The reality that Australian singer/songwriter Kasey Chambers creates great American music is now longer news. She’s been doing it since the late 1990s. Nor is the fact that she and her Aussie husband Shane Nicholson produce fantastic Appalachian-style tunes. The duo’s 2008 release, Rattlin’ Bones, clearly proved their mettle. What’s remarkable is that the two seem more authentic and gifted than any of Uncle Sam’s progeny. Their new album Wreck & Ruin clearly outshines any acoustic American country roots releases from this year. These wizards from Oz have brewed up the most potent blend of old school male/female duets since the days of Gram Parsons and Emmylou Harris. Global village, indeed!

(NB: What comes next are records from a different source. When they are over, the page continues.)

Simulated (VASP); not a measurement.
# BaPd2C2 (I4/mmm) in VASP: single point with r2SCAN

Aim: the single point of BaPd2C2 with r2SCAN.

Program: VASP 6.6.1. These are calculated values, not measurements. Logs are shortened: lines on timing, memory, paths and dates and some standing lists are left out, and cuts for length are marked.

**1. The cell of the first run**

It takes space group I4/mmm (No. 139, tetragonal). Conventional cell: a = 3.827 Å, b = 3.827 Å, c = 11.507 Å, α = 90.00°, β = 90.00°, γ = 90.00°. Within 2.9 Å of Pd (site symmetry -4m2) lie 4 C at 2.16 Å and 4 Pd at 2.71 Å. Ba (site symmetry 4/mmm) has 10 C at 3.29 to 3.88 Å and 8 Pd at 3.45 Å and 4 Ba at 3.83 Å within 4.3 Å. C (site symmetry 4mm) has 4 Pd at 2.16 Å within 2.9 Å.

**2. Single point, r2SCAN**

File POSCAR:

The songs themselves frequently deal with the true and everlasting love the two share for each other. Sure, the material may border on the schmaltzy, but what keeps the music from being treacly are the sincerity in which it is sung, the sometimes coarseness of the homespun singing and playing, and the eccentricity in which they deliver the goods. The two find the purity playing in the dirt rather than ascending to a higher plane, thanks in large part to the banjo and fiddle playing that really grounds the sound.
So even when the duo compare themselves to “Adam and Eve”, the hymn-like cadences are offset by the strings so that the song is a country blues about living with “God on their tail” after eating forbidden fruit. And when they sing about “Your Sweet Love”, they note that love alone is not enough to save one from the problems of living. The world is too much with them (and us).
Of course, they also know how to party. The uptempo “Sick as a Dog” heralds the hangover that awaits but celebrates the manic fever of the moment. “Flat Nail Joe” lets the rhythms take one into the pleasures of just hanging out and being. The variety of the 13 self-penned songs lets the pair explore lots of different styles, but the results always showcase their male/female harmonizing. They sing in and out of each others’ voices, sometimes one taking the lead and then the other. The two as one become the smoky flavor in the musical whiskey that distillation highlights; the cauldron which transforms plain alcohol into something special.
When they imagine parting as “Familiar Strangers”, the singing connects them at the root. So even they trade tropes (“Like the curtain at the end of the show / Like the sound of a lonesome whistle blow”), they come off as a matched pair. Their familiarities overwhelm their estrangement, which deepens the sadness of the lyrics ( i.e., “a race in which everyone comes in last”). And when the pressures of life in a place scarred by nature become too much, as in “Dustbowl”, the two mostly sing as one to suggest shared misery is still misery.
Chambers’ brother Nash produced the record live in the studio on a ranch in rustic Australia. He includes snippets of people talking as the tape rolled before the music started to give the album an informal feeling. He also puts his sister’s banjo right out front as lead instrument. She’s ably joined by pickers John Bedggood (fiddle) and Jeb Cardwell. But hers and her husband’s singing is the main attraction here. The two make beautiful music together, country style. While it may seem strange that acoustic American styles have rooted in such a distant place, the flower is as sweet as any ever produced in the USA.